Drivers say they are being left in traffic “limbo” – leading to long lineups – after a road project resulted in a signal “short cycling” on Barnet Highway.
Ken Bell drives the Barnet daily from Coquitlam and said that the morning commute has been chaos for about six weeks.
“It is very frustrating,” Bell said. “The worst part of my day, actually. (This) has meant a huge clusterf*** on the Barnet.”
The bottleneck starts, Bell said, at the Suncor terminal intersection near the border of Port Moody and Burnaby along a section of recently repaved the road. The repaving project removed what is known as an inductive traffic loop, in which the weight of a vehicle triggers a sensor that makes the light change, according to an email Bell received from Burnaby engineering department.

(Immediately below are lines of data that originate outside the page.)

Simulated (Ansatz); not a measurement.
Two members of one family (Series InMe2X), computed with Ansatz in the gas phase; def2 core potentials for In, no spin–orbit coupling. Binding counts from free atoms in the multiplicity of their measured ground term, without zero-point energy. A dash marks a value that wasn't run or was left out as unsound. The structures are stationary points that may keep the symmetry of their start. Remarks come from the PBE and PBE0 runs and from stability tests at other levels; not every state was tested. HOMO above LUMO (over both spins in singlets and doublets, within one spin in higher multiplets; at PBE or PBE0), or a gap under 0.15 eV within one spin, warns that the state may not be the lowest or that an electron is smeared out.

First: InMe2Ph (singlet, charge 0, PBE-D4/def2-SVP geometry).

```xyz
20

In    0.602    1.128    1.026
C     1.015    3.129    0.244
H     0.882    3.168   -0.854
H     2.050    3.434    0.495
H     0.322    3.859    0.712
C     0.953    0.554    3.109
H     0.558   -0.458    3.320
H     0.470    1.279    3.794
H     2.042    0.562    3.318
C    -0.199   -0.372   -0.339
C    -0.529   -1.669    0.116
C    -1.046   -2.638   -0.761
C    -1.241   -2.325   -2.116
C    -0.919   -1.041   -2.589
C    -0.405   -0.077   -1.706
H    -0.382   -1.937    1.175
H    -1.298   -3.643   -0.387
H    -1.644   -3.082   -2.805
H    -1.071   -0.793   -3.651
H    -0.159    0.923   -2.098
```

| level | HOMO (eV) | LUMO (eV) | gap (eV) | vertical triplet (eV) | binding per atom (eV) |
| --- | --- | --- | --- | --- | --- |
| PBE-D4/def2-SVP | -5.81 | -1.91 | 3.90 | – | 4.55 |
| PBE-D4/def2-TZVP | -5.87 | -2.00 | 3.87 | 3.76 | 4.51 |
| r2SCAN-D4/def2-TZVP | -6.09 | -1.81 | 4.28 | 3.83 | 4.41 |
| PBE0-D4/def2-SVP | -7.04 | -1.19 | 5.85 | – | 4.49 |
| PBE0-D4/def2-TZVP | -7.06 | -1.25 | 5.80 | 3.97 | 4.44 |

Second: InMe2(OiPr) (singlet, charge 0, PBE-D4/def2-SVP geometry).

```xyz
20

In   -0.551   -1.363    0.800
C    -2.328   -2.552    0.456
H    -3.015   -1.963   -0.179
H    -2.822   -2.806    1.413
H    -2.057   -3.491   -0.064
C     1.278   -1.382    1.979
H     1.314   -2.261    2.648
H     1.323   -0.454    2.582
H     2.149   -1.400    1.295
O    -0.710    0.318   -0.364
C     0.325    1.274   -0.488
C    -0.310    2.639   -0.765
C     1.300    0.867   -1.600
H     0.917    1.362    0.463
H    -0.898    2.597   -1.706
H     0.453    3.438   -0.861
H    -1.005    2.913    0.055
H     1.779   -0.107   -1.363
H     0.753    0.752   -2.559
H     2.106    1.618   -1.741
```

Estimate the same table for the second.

The situation, Bell said, has resulted in the intersection’s light “short cycling” – meaning it the light constantly triggers to go red despite there not being any vehicles needing to cross.
“There is no reason for this short cycling, even if work is going on at the terminal requiring crews to go back and forth with their equipment,” Bell said in an email to the city. “Many times the light just goes red and there is no one crossing.”
During peak traffic in the mornings, these constant red lights are causing “extreme backups,” Bell said, with vehicles lined up all the way to Clarke Street in Port Moody.
Bell wrote to acting Port Moody mayor Hunter Madsen about the problem and the politician said he too had been left in “limbo” by the light recently.
“I also encountered that light at the Suncor terminal stop some days ago - and, just as you described it, the Barnet commuters all stopped and sat there in limbo for a while, without any cross traffic,” Madsen wrote in an email to Bell.
A reporter for Burnaby Now visited the intersection Thursday morning and witnessed the light changing more than a dozen times in just a few minutes, despite there being no drivers or pedestrians looking to cross. Hundreds of vehicles were backed up.
Bell has written to the City of Burnaby and received an explanation of the situation earlier this week.
“Currently, the eastbound through and protected left are in ‘constant call’ due to the lack of loops,” a City of Burnaby traffic technician wrote in an email to Bell. “We have reduced the max green on the left and added a max recall for westbound through. Once the traffic loop is installed, we will change the signal timing back to normal.”
No timeline is given for when the traffic loop will be installed and that frustrates Bell.
“The repaving work is now complete and it would seem to me that it’s incumbent of the city to fix the problem that it created that is affecting thousands of motorists coming out of the Tri-Cities every morning,” Bell wrote in an email to the city. “Why didn’t the city have a plan to deal with this looping issue before the repaving project started anyway?”
Bell has asked the city to just remove the entire light until the loop is installed.